Yes, men and women see themselves differently. Again, gender equality by the metrics they use is largely concerned with material equality. That doesn't preclude social factors from influencing how gender roles are conceptualized and expressed. If what you're interpreting from these studies is true, that there is a natural drive to the exclusion of all other motivators in vocational choice based on gender, there would be uniformity in all cultures across the globe when controlled for material concerns, which a weak correlation at best.

Edit to get lengthy: When dealing with a paper about the relationship between "gender equality" and "sex/gender differences," it is important not to assume that the tool used measured what people think it measures. Gender equality indexes tend to be tools which serve a particular purpose (most often political), and there are many conceptual and operational issues which have been raised by researchers (e.g. see Bericat, 2012, Hawken & Munck, 2013, Permanyer, 2015). As Boulicault points out, we should ask ourselves:

>In other words, is it a valid and reliable way to quantify the phenomenon of gender equality?

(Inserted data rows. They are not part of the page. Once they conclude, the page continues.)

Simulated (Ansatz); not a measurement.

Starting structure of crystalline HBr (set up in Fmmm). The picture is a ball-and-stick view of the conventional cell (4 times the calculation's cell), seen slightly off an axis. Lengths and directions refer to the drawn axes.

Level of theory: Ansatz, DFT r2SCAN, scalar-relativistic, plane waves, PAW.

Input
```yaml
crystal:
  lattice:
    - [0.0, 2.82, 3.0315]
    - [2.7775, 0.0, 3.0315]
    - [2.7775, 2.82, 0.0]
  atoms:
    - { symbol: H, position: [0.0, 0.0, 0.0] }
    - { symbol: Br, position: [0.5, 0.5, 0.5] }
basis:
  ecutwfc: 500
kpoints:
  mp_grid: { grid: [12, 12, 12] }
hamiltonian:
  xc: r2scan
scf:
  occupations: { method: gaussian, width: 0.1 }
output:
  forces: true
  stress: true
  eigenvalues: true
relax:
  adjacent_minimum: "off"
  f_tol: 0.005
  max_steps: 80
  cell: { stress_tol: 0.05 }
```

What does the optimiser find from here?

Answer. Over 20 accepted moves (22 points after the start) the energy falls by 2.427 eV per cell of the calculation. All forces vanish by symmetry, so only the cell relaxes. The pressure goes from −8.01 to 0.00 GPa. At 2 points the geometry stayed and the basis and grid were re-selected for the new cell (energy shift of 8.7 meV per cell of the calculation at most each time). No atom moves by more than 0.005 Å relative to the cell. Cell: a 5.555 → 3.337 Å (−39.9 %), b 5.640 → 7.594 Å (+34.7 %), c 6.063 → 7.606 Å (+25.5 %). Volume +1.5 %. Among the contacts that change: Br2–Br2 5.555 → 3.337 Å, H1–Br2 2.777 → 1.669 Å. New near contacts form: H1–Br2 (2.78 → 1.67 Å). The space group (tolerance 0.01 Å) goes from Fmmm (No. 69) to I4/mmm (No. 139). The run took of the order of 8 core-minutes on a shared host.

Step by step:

>The answer to this question depends on the construct definition, i.e. on how “gender equality” is defined. The UN defines gender equality as the “full equality of rights and opportunities between men and women.” However, between the ten words of this definition lie a plethora of details and complications. What does it mean in practice for men and women to have “full equality of rights and opportunities”? Does it matter whether men and women feel equal or is it enough that they have equal rights and opportunities? Should the equality of rights and opportunities be understood differently in different domains, for example in healthcare vs. politics? These kinds of questions have been heavily debated, leading to the identification of different dimensions and definitions of gender equality.

>These complexities are reflected in the ways gender equality is measured. One reason that so many gender equality measures exist (and that these measures are compound indices rather than uni-dimensional indicators) is precisely because gender equality is complex and can be conceptualized and defined, and therefore measured, in many different ways. As such, rather than seeing all these measures as strictly competing, it’s helpful to think of them as different tools, each suited to measuring different constructs or dimensions of gender equality. For instance, if you want to measure gender equality within social institutions, you won’t want to use the GGGI, which is intended to measure gender equality across four broad domains. Instead, an index like SIGI -- which is specifically created to measure gender equality (and gender discrimination) in social institutions -- would be the better tool for the job. In other words, just like you would use a thermometer over a meter stick to measure water temperature, you would use SIGI over the GGGI to measure gender equality in social institutions.


These indexes tend to measure achievement outcomes in particular dimensions of interest, such as "political empowerment" (think the proportion and distribution of men and women in politics). It is worthwhile to highlight the fact that Guiso et al. (2008) use the GGI, but explicitly think of it as "women's emancipation (GGI)."

There are two things to keep in mind here. First, not all of these dimensions may be relevant to specific outcomes. As Else-Quest et al. (2010) remark:

>Some aspects of gender equity may be more germane to math achievement than others; for example, equal access to formal schooling (at all levels) surely has a profound impact on girls’ math skills, but women’s greater life expectancy is probably less relevant.

Second, there is the issue of the concept of gender itself. For many, the research question is whether sociocultural factors associated with gender (gender attitudes, norms, stereotypes, ...) contribute to societal sex/gender differences in outcomes. As Noll explains:

>Understanding gender norms and stereotypes is critical to understanding why gender equality and gender neutrality are not the same concepts. Norms, attitudes, and stereotypes about gender give people information about what is typical and/or desirable in their social context and influence their preferences, beliefs, and behavior. Psychological research has repeatedly demonstrated that gender stereotypes and norms matter for how people conduct their lives and that they contribute to gender differences, and that gender stereotypes and norms are robust even in societies with high gender equality.

Being more "gender equal" does not necessarily mean that, for example, there are less gender stereotypes, that boys and girls are raised in the same manner, etc. For instance, Breda et al. (2020) argue:

>This means that countries that have eliminated the most the male-primacy ideology or “vertical gender norms” regarding women access to the labor market or even leadership positions are also countries that have developed more “horizontal essentialist norms” regarding women’s and men’s appropriate skills, behaviors, or emotions.

Therefore, countries which are and/or have become more "gender equal" over time do not necessarily have, inversely and for instance, weaker gender stereotypes about boys of the sorts which are related with boys' achievements in literacy (e.g. see Retelsdorf et al., 2015, Pansu et al., 2016, Heyder et al., 2017).